We have extensively utilized the string processing ...



Using Tcl To Build A Buzzword* Compliant Environment That Glues

Together Legacy Analysis Programs

Carsten H. Lawrenz, Rajkumar C. Madhuram,

Siemens Westinghouse Power Corporation, Orlando, Florida

{Carsten.Lawrenz,Rajkumar.Madhuram}@swpc.

Abstract. The Siemens Integrated Design (SID) Environment is a system that allows engineers to link together many legacy computer programs. This capability provides significant reduction in effort for defining the conceptual design of electrical generators. The SID environment is a generic tool for running all types of analysis programs (methods) as well as managing their associated data. Methods are plugged into the environment in a simplified fashion by using a well-defined interface. Any features that are added to the environment immediately benefit all methods. Data can be shared between remote sites through an in-house developed, java based, replication server. This paper discusses how Tcl was used to develop the SID Environment and why it was the best choice for our application.

* Buzzwords: Scalable, Multi User, Client Server, Distributed, Cross Platform, Customizable.

1. Introduction

1.1 Business Case

Siemens Westinghouse relies on various complex computer calculations for designing electrical generators. Various computer programs (methods) written in FORTRAN and other languages have been used over time. Because each method addressed specific aspects of generator design, they existed as standalone entities. Running each method required the manual creation of input files and the manual extraction of output data to prepare it as the input for other methods. More complications arose when trying to incorporate the more contemporary functionality of spreadsheets. This process, and its many iterations, when performed by several different design teams, resulted in several manual hand-offs of information. Furthermore, this created an immense paper trail, data integrity issues, and time and effort spent trying to keep the design teams synchronized.

There was an effort to reduce the time required to conceptually design an electrical generator from 180 Days and 10 engineers to 18 Days and 3 engineers. The project was incrementally funded; therefore quick turn around time was required.

Although most of our user platform was UNIX based, we knew we may want to use the Windows platform some time in the future. The computer languages with GUI support that ran at the time (1995) on both platforms were limited. We evaluated a third party GUI library (Galaxy) which was C based. We found its use of coding too difficult to develop a prototype quickly. Java was still only known as Coffee. By chance, the authors discovered Tcl/Tk. Although Tcl was not officially available on Windows at the time, various Windows versions did exist.

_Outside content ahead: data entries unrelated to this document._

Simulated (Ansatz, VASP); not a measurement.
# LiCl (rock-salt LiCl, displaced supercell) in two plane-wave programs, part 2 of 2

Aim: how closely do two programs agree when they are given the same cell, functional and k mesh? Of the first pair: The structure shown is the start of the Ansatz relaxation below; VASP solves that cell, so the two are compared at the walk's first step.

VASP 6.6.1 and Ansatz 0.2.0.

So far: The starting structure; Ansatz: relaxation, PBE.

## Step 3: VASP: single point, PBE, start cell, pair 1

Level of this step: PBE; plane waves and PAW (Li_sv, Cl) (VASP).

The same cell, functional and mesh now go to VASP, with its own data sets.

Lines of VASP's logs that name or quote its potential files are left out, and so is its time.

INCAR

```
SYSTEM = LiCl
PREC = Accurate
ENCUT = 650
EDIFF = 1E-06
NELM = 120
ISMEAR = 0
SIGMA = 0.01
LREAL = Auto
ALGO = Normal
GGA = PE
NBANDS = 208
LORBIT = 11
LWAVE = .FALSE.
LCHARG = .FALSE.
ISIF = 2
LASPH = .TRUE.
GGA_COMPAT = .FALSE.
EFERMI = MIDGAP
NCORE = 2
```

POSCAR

Siemens Westinghouse designed an architecture that enabled methods to be easily plugged in, instantly sharing data among other methods. Using Tcl lent itself to fast prototyping and development. Six months into development, engineers were able to start using the newly created environment.

[pic] Figure 1: SID Architecture

1.2 Basic Usage

The SID Environment simplifies the conceptual design process by automating and linking manual tasks. Users attend a one day training class during which they’re ID’s are registered in the SID database. Once registered, typing ‘sid’ in a command window launches the environment.

Each user works in their own unique data set that we call a case. These cases are collected in folders and are presented in a hierarchical format similar to a file manager. The folders and cases also mimic UNIX type file access permissions, which the user can modify. Any a number of methods are associated with each case. The user opens a case by selecting a method. The case is then locked to disable access by other users.

The case is displayed to the user as a window. Within this window the input screens for each associated method may be displayed. A method screen, by default, is a table of variable names. The environment allows customized input screens for each method as well. Users can select on any variable’s entry box and change its value. Validations of input data for each variable are provided. A popup menu provides descriptions for each variable. The variables’ descriptions, units and type are all defined in a global variable file.

The scope of each variable is global within the case, which allows methods to communicate. The user may select to run one method or several methods in series. As each method runs, the environment automatically updates the variables within the scope of the case. This transfer of data is accomplished by the use of input and output forms which are detailed below.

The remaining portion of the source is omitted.